Internal Revenue Service announced tax season, for both electronic and paper tax returns, will begin Monday, Jan. 29 and end April 17, giving taxpayers
two additional days to file beyond April 15.
In 2018, April 15 falls on a Sunday, and this would usually move the filing deadline to the following Monday – April 16. However, Emancipation Day – a legal holiday in the District of Columbia – will be observed on that Monday, which pushes the nation’s filing deadline to Tuesday, April 17, 2018. Under the tax law, legal holidays in the District of Columbia affect the filing deadline across the nation.
Along with the announcement, the IRS issued several reminders:
- By law, the IRS cannot issue refunds on tax returns claiming the Earned Income Tax Credit or the Additional Child Tax Credit before mid-February. This applies to the entire refund — even the portion not associated with the EITC and ACTC.
- Many financial institutions do not process payments on weekends or holidays, which can affect when refunds reach taxpayers.
- Taxpayers should keep copies of their prior-year tax returns for at least three years.

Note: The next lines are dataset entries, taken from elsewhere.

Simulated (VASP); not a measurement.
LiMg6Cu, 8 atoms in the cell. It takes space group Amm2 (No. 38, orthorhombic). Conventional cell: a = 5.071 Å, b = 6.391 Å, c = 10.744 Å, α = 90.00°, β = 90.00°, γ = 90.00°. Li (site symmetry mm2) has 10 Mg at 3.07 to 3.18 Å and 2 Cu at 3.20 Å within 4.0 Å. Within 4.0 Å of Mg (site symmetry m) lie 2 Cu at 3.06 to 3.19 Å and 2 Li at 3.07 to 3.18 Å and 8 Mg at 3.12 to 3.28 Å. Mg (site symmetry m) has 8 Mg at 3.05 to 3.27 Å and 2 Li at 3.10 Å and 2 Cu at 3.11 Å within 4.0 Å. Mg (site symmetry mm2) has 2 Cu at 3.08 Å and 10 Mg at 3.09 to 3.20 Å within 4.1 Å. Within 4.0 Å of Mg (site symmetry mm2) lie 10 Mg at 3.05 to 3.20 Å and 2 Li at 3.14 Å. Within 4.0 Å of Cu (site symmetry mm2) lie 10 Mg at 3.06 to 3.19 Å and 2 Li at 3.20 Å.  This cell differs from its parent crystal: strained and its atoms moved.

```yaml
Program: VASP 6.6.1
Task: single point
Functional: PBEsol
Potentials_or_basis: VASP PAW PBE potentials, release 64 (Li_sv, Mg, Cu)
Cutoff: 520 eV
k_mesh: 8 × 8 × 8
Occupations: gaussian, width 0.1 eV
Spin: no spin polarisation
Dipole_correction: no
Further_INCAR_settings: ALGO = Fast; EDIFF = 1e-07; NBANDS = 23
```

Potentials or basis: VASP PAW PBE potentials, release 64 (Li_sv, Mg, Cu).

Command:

- E-file and direct deposit for refunds are the fastest and safest way to file an accurate income tax return and receive a refund.
Read more: 2018 tax filing season begins Jan. 29
Withholding guidance coming
The IRS is working to develop withholding guidance to implement the tax reform bill signed into law on December 22. Initial withholding guidance is expected in January and employers and payroll service providers will be encouraged to implement the changes in February. The IRS emphasizes this information will be designed to work with the existing Forms W-4 that employees have already filed, and no further action by taxpayers is needed at this time.
Use of the new 2018 withholding guidelines will allow taxpayers to begin seeing the changes in their paychecks as early as February. In the meantime, employers and payroll service providers should continue to use the existing 2017 withholding tables and systems.